One of the points raised by Fletcher is very similar to what I posted yesterday, in that we need to write down a history book that goes beyond 1943, get past the past and stop putting the blame for all our problems on the Canaanites or Mamluks, Crusaders or Israelites, Ottomans, Colonialists, Persians or others.

Check out the rest of his insightful post [Here].

All this history matters hugely. Freedom is a common theme. Yet some interlocutors (see lively exchanges on previous blogposts ) can’t see past the past when it comes to the Brits. So for all that we talk of the Britain of Beckham, Prince William and London 2012, they see the ghosts of Balfour, Prince Bertie and London 1192.

One of the most important projects in contemporary Lebanon is the effort to write a shared version of the events that shaped the nation. We have to be as honest as possible about our role in that history, but not be trapped by it; conscious of it but not constrained by it. We should not give lectures, but neither should we take them from countries that still manipulate Lebanon for their own interests, or from those who want to use us as the excuse. After all, if we were as good at conspiracy as some claim, we would still have an Empire.

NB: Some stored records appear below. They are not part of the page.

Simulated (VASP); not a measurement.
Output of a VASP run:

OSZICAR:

The key to Lebanon’s future lies not in arguing over whether it is all the fault of the Canaanites or Mamluks, Crusaders or Israelites, Ottomans, colonialists, Persians or others, fascinating as that debate can be. The key lies in shaping the conditions for the 70th anniversary of Lebanese independence to be the first year of meaningful Lebanese freedom. A year when already, perhaps for the first time in a generation, we have a PM selected without reference to Damascus. Our external interference should continue to be to give Lady T’s ‘ironclad support to Lebanon’s sovereignty’. I read recently that there is an international conspiracy to keep Lebanon stable – count me in for that one.

It is not just about the last Sykes and Picot, but the next ones. And they should have Arabic names.